Ill-formed Code Unit Sequences | VantageCloud Lake - Ill-formed Code Unit Sequences - Teradata Vantage

Teradata® VantageCloud Lake

Deployment
VantageCloud
Edition
Lake
Product
Teradata Vantage
Published
January 2023
ft:locale
en-US
ft:lastEdition
2024-12-11
dita:mapPath
phg1621910019905.ditamap
dita:ditavalPath
pny1626732985837.ditaval
dita:id
phg1621910019905

Ill-formed code unit sequence errors occur when the byte values in a character string do not follow the encoding rules. These exceptions are detected while importing characters from a UTF8 or UTF16 session to a Unicode character string, or exporting from a Unicode character string to a UTF16 or UTF8 session.

UTF8 and Unicode

In a session where UPT is disabled, an error is returned when an ill-formed sequence error is encountered and processing stops.

In a Pass Through session, processing continues without error and a UNICODE REPLACEMENT CHARACTER (U+FFFD) is stored in the destination string for each ill-formed byte in the source string sequence.

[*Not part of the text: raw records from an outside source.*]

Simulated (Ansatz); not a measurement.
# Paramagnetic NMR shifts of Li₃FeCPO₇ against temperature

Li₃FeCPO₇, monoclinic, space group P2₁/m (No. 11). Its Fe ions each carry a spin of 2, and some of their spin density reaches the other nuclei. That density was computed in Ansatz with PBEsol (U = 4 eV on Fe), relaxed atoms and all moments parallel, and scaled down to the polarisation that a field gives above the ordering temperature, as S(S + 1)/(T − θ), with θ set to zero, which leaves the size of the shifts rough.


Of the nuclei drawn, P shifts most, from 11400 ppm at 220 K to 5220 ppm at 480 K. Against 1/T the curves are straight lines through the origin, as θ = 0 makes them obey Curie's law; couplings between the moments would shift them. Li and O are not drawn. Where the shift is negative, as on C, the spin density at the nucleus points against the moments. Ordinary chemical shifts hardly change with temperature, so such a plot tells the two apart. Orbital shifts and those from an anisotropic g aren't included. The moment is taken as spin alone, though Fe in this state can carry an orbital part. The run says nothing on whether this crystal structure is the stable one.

The following table shows how UTF8 source strings are converted to UTF16 destination strings with replacement characters. The replacement stops once a well-formed byte sequence is encountered.

Ill-formed UTF8 Source String UTF16 Destination String With Replacement Characters
80 FFFD
C261 FFFD0061
E18065 FFFDFFFD0065
F1808062 FFFDFFFDFFFD0062
63F48164 0063FFFDFFFD0064
C3679068A0BF69 FFFD0067FFFD0068FFFDFFFD0069

Ill-formed sequence exceptions during export to UTF8 are rare and can only occur if the source Unicode string is not well-formed.

UTF16 and Unicode

In a session where UPT is disabled, an error is returned when an ill-formed sequence error is encountered and processing stops.

In a Pass Through session, the following occurs for ill-formed sequence errors:
  • In cases where a High Surrogate is not followed by a Low Surrogate or a Low Surrogate is not preceded by a High Surrogate, processing continues without error and a UNICODE REPLACEMENT CHARACTER (U+FFFD) is stored in the destination string for each inappropriate surrogate. For example, the ill-formed UTF16 source string of ‘D800D800’ is converted to the UTF16 destination string with replacement characters of ‘FFFDFFFD’.
  • If the length of the source UTF16 character string is odd on import, processing continues without error and a trailing UNICODE REPLACEMENT CHARACTER (U+FFFD) is stored in the destination string for the partial source byte. For example, the ill-formed UTF16 source string of ‘D800’ is converted to the UTF16 destination string with replacement characters of ‘FFFD’.